Facebook does not assign the IDs sequentially, and I suspect they have some regime for assigning numbers.
I recently fixed exactly this bug, so it is a real problem.
I would make it UNSIGNED, simply because that is what it is.
I would not use a string. That makes comparisons painful and your indexes clunkier than they need to be.
You can't use INT any more. Last night I had two user ids that maxed out INT(10).
I use a bigint to store the facebook id, because that's what it is.
but internally for the primary and foreign keys of the tables, i use a smallint, because it is smaller. But also because if the bigint should ever have to become a string (to find users by username instead of id), i can easily change it.
so i have a table that looks like this:
profile
- profile_key smallint primary key
- profile_name varchar
- fb_profile_id bigint
and one that looks like this
something_else
- profile_key smallint primary key
- something_else_key smallint primary key
- something_else_name varchar
and my queries for a singe page could be something like this:
select profile_key, profile_name
from profile
where fb_profile_id = ?
now i take the profile_key and use it in the next query
select something_else_key, something_else_name
from something_else
where profile_key = ?
the profile table almost always gets queried for almost any request anyway, so i don't consider it an extra step.
And ofcourse it is also quite ease to cache the first query for some extra performance.
If you are reading this in 2015 when facebook has upgraded their API to 2.0 version. They have added a note in their documentation stating that their ids would be changed and would have an app scope. So maybe there is huge possibility later in the future that they might change all the ids to Alpha numeric.
https://developers.facebook.com/docs/apps/upgrading#upgrading_v2_0_user_ids
So I would suggest to keep the type to varchar and avoid any future migration pains
Your math is a little wrong... remember that the largest number you can store in N bytes is 2^(N) - 1... not 2^(N). There are 2^N possible numbers, however the largest number you can store is 1 less that.
If Facebook uses an unsigned big int, then you should use that. They probably don't assign them sequentially.

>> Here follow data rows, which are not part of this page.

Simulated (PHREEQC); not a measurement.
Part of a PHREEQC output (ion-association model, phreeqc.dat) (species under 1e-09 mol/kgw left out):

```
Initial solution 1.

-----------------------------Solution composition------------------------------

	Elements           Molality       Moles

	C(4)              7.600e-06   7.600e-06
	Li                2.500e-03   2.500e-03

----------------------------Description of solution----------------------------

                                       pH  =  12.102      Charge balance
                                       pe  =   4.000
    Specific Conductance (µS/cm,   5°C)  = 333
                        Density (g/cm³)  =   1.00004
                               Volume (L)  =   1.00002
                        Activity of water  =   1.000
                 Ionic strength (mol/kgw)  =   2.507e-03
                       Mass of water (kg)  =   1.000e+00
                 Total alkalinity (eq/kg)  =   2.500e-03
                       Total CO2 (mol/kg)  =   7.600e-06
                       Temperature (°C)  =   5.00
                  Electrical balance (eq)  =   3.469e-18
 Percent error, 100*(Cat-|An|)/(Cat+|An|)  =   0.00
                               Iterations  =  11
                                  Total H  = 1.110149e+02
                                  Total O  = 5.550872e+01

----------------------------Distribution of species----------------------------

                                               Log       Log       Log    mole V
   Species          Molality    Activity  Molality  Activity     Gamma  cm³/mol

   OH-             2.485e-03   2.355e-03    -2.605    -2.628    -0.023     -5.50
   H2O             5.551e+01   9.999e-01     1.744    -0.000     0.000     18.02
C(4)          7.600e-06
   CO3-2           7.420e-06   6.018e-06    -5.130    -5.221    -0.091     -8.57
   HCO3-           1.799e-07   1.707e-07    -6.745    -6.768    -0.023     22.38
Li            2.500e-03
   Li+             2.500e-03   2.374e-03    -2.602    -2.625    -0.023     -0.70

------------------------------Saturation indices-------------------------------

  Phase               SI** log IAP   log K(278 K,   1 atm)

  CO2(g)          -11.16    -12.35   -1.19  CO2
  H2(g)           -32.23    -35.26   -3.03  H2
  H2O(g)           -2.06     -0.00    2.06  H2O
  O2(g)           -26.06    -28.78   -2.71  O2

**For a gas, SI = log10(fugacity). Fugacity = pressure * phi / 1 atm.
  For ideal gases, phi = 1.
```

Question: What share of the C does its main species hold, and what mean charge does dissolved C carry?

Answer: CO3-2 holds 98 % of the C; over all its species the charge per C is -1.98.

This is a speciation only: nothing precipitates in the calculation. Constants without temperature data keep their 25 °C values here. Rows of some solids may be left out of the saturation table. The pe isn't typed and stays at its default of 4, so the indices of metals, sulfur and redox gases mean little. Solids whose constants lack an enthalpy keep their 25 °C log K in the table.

Yes, you could get away with a varchar... however it would be slower (but probably not as much as you are thinking).
Store them as strings.
The Facebook Graph API returns ids as strings, so if you want comparisons to work without having to cast, you should use strings. IMO this trumps other considerations.
I would just stick with INT. It's easy, it's small, it works and you can always change the column to a larger size in the future if you need to.
FYI:
VARCHAR(n) ==> variable, up to n + 1 bytes
CHAR(n) ==> fixed, n bytes
Unless you expect more than 60% of the world's population to sign up, int should do?